What good is information if it’s not easily accessible to those who need it most? That’s the problem The Salvation Army Center for Applied Research and Innovation (CARI) and the Department of Housing and Urban Development (HUD) sought to solve through a recent collaboration that streamlined the user experience across HUD webpages.
The result? A simpler, more user-friendly website—and a 2025 “Service to the Citizen Award.”
The national award, which CARI was named as a co-recipient of in the “delivering excellence in digital services” category, honors “exemplary public servants who excel in delivering impactful services that positively affect the lives of the public.”
Other winners include leaders from the U.S. State Department, Department of Health and Human Services, and Department of the Treasury—all chosen by a selection committee composed of individuals who have held senior-level positions in government. The award will be presented in Washington, D.C. Sept.19.
“Receiving the 2025 Service to the Citizen Award is a powerful reminder of what’s possible when we center people in the design of public services. Our collaboration with CARI responded to an urgent need to make HUD’s state webpages easier to navigate, more responsive to the public and focused on helping people access reliable housing information quickly,” said HUD State Webpage Transformation Project Design Strategy Lead Dr. Mel Lee, reflecting her personal perspective and experience as a federal employee at the time of the project.

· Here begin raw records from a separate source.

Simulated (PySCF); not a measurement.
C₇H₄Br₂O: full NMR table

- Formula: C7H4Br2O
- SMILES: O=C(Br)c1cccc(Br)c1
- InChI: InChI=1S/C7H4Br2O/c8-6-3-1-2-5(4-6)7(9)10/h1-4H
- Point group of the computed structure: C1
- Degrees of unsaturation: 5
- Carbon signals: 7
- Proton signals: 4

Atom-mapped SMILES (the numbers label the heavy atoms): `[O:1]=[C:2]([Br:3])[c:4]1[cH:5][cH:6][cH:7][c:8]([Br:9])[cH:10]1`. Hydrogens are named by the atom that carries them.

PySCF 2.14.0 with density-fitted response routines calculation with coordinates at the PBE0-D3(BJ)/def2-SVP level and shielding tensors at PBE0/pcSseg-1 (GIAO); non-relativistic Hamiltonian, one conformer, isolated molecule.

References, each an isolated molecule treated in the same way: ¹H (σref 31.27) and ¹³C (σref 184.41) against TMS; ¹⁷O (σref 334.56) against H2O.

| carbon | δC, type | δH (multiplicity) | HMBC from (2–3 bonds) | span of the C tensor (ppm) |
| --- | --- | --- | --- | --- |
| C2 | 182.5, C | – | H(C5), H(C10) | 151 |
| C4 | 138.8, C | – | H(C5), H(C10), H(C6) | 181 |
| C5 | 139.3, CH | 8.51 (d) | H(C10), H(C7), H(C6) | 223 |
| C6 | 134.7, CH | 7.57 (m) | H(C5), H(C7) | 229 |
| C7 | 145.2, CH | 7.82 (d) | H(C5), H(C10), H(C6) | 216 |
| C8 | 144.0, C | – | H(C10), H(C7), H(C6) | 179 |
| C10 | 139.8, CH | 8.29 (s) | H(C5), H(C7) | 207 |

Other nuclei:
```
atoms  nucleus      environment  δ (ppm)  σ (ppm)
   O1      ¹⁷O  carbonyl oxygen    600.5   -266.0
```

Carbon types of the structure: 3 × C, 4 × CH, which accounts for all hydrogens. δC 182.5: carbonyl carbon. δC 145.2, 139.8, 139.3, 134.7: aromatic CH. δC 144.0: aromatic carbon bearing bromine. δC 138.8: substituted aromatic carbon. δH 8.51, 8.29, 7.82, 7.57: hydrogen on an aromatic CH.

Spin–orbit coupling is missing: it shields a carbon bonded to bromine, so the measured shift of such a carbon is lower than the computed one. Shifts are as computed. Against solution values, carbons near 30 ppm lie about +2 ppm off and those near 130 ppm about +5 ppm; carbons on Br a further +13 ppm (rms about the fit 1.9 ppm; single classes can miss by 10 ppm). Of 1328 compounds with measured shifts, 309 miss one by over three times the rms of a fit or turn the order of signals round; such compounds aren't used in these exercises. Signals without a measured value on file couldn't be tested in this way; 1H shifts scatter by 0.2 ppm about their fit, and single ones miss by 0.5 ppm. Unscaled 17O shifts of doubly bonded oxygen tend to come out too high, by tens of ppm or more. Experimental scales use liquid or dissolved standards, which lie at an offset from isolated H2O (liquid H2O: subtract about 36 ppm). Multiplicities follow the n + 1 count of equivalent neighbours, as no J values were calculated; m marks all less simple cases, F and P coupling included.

“Instead of relying on assumptions, we listened; especially to individuals with lived experience of homelessness and housing instability, including residents at The Salvation Army’s Center of Hope,” she said. “Their voices shaped every aspect of the redesign, from the words we used to how information was organized. HUD serves some of the most vulnerable people in our country, and this project showed that when we design with them—not just for them—we can create tools that truly meet their needs and help them get support more easily.”
Lee first connected with CARI Managing Director Ben Hurst while he was pursuing his doctoral work at the University of Southern California. Hurst said HUD was concerned about its national website and wanted to redesign it to better serve vulnerable populations, specifically those experiencing homelessness. The issue? HUD is not a service provider.
Conversations revealed CARI was an ideal collaborator for HUD’s website redesign project due to its placement on the Center of Hope campus in Anaheim, California, The Salvation Army’s 325-bed emergency shelter.
“The Salvation Army from the beginning has been synonymous with social innovation, and anything we all can collectively do that keeps the organization as an innovative thought leader in serving others in the 21st Century, that’s a huge deal,” Hurst said.
Hurst said CARI agreed to facilitate focus groups with volunteers from the Center of Hope shelter, along with individuals from another shelter The Salvation Army runs in Placentia, California.
In fall 2024, teams flew in from Washington, D.C. for several multi-day focus groups. CARI set up computer labs, which allowed the team to receive direct feedback from shelter guests on the website’s usability, following The Salvation Army’s protocols—participants were volunteers and received gift cards for their time and contributions to the project.
The team found over 2,400 outdated state webpages were preventing users—75 percent of whom faced housing insecurity and 35 percent were experiencing homelessness—from easily finding the resources they needed.
Using the findings from the focus groups, HUD was able to consolidate the sites into just 100 streamlined webpages. The move greatly reduced the number of clicks required to get help.
The revamped sites also include prominently displayed resource buttons along with a new “Need More Help” feature that connects site visitors directly to field offices, among other additions.
HUD was able to apply the findings to revamp the digital experience across all 50 states’ webpages. The result? Immediate, measurable impact. More than 17,500 service requests have been submitted via the new feature, with 95 percent resolved within 24 hours.
“This isn’t something you put on a mail appeal, ‘We helped redesign HUD’s website so more people could get help,’” Hurst said. “It’s a direct service to a really broken and vulnerable population that will result in high-impact help, and it’s such a testament to The Salvation Army that we collectively have a vision to be in that space as change agents.”